We need a fresh approach. I think I know what that fresh approach should be. Close down the failing state, dismiss all the bureaucrats, unleash private enterprise and exploit accelerating technological progress.

We need a safety net for the most vulnerable in society but if you pay people handsomely for getting a sick note from their GP many people will do that and the GP doesn’t care. It is not his money.

Thatcher called her opponents in the Tory party ‘the Wets’ and how right she was. Except for her, Wets have dominated the Government since the war. Comedians find it hard to be funny because they cannot offend anyone. The funniest jokes are deeply offensive; that is what makes them funny. I offend somebody nearly every time I open my mouth but at least I hope I am not completely boring. People need to learn to fight their corner. You have to be able to take a joke and make one.

Reform and Nigel Farage have an advantage because they offer the hope of something new. Farage needs to be bold, especially in terms of the economy. The Tories and Labour will find it hard to respond because their parties are stuffed with Wets imbued with the old big state religion. The Lib Dems are the ultimate example of this tendency – blandness on a Cosmic scale. The middle of the road gave political form with a leader so crass as to be risible.

The reelection of Trump in the US is a reflection of what is happening. Biden’s spending like no tomorrow with other people’s money or money that the Federal Reserve has helpfully printed for him illustrates perfectly what is wrong. Can anyone point to anything in domestic or foreign policy achieved in Biden’s presidency? He was just another apparatchik steeped in the old religion of the big state, high taxes, and nanny knows best.

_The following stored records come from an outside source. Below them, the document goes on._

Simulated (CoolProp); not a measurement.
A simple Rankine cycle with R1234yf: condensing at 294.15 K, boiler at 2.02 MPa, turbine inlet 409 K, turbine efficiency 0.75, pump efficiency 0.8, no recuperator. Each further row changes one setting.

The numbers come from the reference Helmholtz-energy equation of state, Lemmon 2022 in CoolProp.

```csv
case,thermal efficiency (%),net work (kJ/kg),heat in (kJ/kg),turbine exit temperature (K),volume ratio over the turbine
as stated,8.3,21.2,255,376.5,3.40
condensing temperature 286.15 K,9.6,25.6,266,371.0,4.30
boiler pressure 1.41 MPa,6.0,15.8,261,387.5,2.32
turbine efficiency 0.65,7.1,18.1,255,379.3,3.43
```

To hell with all of them. Let’s give Adam Smith a chance.

Someone earning money by his own labor benefits himself. Unknowingly, he also benefits society, because to earn income on his labor in a competitive market, he must produce something others value. In Adam Smith’s lasting imagery, “By directing that industry in such a manner as its produce may be of greatest value, he intends only his own gain, and he is in this, as in many other cases, led by an invisible hand to promote an end which was no part of his intention.”

Adam Smith has sometimes been caricatured as someone who saw no role for government in economic life. In fact, he believed that government had an important role to play. Like most modern believers in free markets, Smith believed that the government should enforce contracts and grant patents and copyrights to encourage inventions and new ideas. He also thought that the government should provide public works, such as roads and bridges, that, he assumed, would not be worthwhile for individuals to provide. Interestingly, though, he wanted the users of such public works to pay in proportion to their use.

EconLib

Adam Smith lived from 1723 to 1790 so through the Age of Enlightenment, which he personified. Imagine if a man of his genius was chancellor of the Exchequer. He would instantly recognise that many modern governments are spending fortunes trying to do the impossible. If they would stop banging their heads metaphorically against a brick wall and most importantly get out of the way with their absurd attempts at micromanagement we would all be better off and much happier.

There will always be rich and poor, winners and losers; that will never change. Homo Sapiens are a competitive animal, competing for territory, wealth, power and, dare I say it, women; and women compete for men. Places where they tried hardest to level the playing field such as communist China, North Korea, Cuba and Soviet Russia did not just fail but became monstrous in the process as they used the full apparatus of the state to try to enforce their impossible goals.

A modern worry is a tendency of advancing technology to concentrate staggering wealth in a few hands. We have been here in the early 20th century when men like Rockefeller and Carnegie became incredibly wealthy. We may need a latter-day Adam Smith to give insights into that problem but I suspect it is a stage and will self-correct over time.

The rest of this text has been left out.